This 5-hour Rule Can Make You A Better Southeast Asian Entrepreneur
Adopt a learning lifestyle; don’t just focus on efficiency and productivity
PHOTO CREDIT: Getty Images
When serial social entrepreneur Michael Simmons – co-founder of Empact, a firm that specializes in entrepreneurship, innovation, and leadership events – looked through the personal histories of some of the world’s most admired business leaders – Warren Buffet, Bill Gates, Elon Musk – he uncovered a pattern. He found that many of these successful people set aside at least one hour a day, or five hours a week, for deliberate practice or learning activities, Simmons writes in this Inc. article.
He called it, the “five-hour rule.” Its power, it seems, lies in the practice of constant and deliberate learning. It’s about adopting a learning lifestyle and systematizing the quest for self-improvement.
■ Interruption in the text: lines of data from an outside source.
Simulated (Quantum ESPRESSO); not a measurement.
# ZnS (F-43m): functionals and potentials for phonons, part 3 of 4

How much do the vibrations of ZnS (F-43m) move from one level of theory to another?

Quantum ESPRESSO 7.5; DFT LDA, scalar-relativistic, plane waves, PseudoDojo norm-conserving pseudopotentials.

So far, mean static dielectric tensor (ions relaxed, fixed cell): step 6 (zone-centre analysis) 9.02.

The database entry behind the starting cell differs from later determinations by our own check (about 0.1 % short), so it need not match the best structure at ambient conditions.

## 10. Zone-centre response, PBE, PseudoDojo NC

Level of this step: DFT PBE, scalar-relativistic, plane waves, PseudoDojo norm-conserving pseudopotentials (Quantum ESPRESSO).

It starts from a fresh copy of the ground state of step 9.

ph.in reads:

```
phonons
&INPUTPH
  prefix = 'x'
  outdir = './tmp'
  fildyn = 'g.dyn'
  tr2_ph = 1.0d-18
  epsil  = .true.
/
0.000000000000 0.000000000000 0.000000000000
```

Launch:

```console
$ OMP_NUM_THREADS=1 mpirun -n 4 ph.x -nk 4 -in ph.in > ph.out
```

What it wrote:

The key is to turn this into a daily habit. Says Dominik Weil, co-founder of Bitcoin Vietnam, “I don’t believe too much in ‘resolutions’ – where you promise yourself, ‘from tomorrow on, everything will be different!’ – and which most of the times you will not be able to live up to.”
Instead, to create positive habits, Weil goes for “steady and ongoing incremental change towards improving yourself. The positive outcomes will follow automatically. Action matters – not wishful thinking. And action starts [with] all these small things in [the] common, average days in your life.”
Different people spend these five hours differently, but their activities can be classified into three types: reading, reflecting, and experimenting. Taking time off for these activities may be counter-intuitive in today’s efficiency-obsessed work culture, but if the success of people like Musk, Gates, and Buffet are any indication, then it's safe to say that investing in yourself today will pay off handsomely in the future.
Simmons cites several prominent figures who are fond of reading: Phil Knight, founder of Nike; Mark Cuban, who reads for over three hours a day; Mark Zuckerberg; and Oprah Winfrey. Singapore’s founding father, Lee Kuan Yew, was also said to have been a voracious reader.
It’s one of the most glaring things that the wealthy have in common, says author Steve Siebold, who spent three decades talking to over 1,200 of the richest people in the world. “Walk into a wealthy person's home and one of the first things you'll see is an extensive library of books they've used to educate themselves on how to become more successful… The middle class reads novels, tabloids, and entertainment magazines,” says Siebold, as reported by Business Insider.
If you haven't yet, start to build your own library. To really widen your horizons, read up on a variety of subjects, not just books on entrepreneurship and business.
Another way to spend that one hour is to just think – about your goals, both short-term and long-term; about a particularly difficult problem you've been trying to crack; about a creative project you've been looking to start. You can do this alone while walking, by ruminating with a friend or colleague, or by writing in a journal, for instance.
Writes Simmons, “When Reid Hoffman needs help thinking through an idea, he calls one of his pals: Peter Thiel, Max Levchin, or Elon Musk. When billionaire Ray Dalio makes a mistake, he logs it into a system that is public to all employees at his company. Then, he schedules time with his team to find the root cause. Billionaire entrepreneur Sara Blakely is a long-time journaler. In one interview, she shared that she has more than 20 notebooks in which she logged the terrible things that happened to her and the gifts that have unfolded as a result.”
However you prefer to do it, creating a daily thinking routine will go a long way towards self-improvement.
Some people choose to spend this time experimenting instead. Test out ideas that you may have been toying with. For instance, if there's a change to a work process that you've been thinking of trying out, spend this time working on that.
There's a chance that your productivity will decrease, but, as the five-hour rule illustrates, it's a sacrifice that has to be made once in a while in order to pursue long term growth through deliberate learning.